The NFL draft is not a crapshoot. Tom Brady (sixth-round pick) can complete a million passes to Wes Welker (undrafted), and it won't change this fact. Brady-to-Welker situations happen because the league turns over players at such a high rate that those not drafted inevitably get their shot. You'll see it again and again, because at just seven rounds, the draft isn't designed to fill rosters completely. This is why roughly 15 percent of the league is made up of undrafted players. But the best players are, on average, drafted high.

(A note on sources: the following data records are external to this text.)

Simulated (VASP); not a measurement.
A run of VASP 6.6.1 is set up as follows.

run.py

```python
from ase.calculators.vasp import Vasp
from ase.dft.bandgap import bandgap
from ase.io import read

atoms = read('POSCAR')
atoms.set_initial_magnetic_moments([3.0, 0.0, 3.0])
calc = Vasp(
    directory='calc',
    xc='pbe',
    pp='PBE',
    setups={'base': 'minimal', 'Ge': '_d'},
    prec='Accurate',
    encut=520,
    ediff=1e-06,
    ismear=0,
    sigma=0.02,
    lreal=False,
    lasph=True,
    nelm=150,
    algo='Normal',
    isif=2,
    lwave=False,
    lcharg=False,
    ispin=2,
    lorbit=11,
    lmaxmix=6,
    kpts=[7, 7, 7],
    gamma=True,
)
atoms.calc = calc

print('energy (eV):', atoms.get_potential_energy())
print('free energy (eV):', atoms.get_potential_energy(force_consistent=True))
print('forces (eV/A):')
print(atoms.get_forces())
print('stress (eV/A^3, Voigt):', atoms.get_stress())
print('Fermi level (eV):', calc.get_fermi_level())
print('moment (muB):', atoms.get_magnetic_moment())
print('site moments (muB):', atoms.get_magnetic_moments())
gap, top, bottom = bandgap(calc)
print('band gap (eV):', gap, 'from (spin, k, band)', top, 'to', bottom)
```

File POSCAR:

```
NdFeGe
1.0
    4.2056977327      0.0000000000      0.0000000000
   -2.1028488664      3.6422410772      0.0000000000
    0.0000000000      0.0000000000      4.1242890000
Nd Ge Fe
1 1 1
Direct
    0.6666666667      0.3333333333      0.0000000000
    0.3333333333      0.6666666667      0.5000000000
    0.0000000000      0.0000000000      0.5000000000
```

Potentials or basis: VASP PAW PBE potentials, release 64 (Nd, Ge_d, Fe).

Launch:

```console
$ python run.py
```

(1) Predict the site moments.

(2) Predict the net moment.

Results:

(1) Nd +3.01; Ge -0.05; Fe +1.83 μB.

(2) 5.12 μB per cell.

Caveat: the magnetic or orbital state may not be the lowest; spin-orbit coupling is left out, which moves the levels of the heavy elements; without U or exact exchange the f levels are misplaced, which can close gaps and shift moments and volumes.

The Pro Bowl isn't a perfect measure of greatness, it's not where number-crunchers and scouts sip scotch together and agree, "Yep, these truly are the best guys." But it's not a bad one. And if you took every Pro Bowl player drafted in the last 10 years, 100 were drafted in Round 1, 36 in Round 2. That means 71 percent of the NFL's best players were drafted in the first two rounds.
Go back another 10 years, when the draft extended to 12 rounds in some years, and the percentage dips to 63 percent. Subtract kickers, punters and special-teams aces from the equation -- most of whom were drafted late or not at all -- and the first two rounds are even more dominant. It's already happening this year -- 28 of 29 healthy first-round picks have started or played big roles in the first two games; same with the second round.
So I'll say it again: The draft is not a crapshoot. And that's why by Week 1 of 2014, and perhaps well beyond, no team in the NFL will be more loaded with talent than the St. Louis Rams. And it won't just be because of the draft.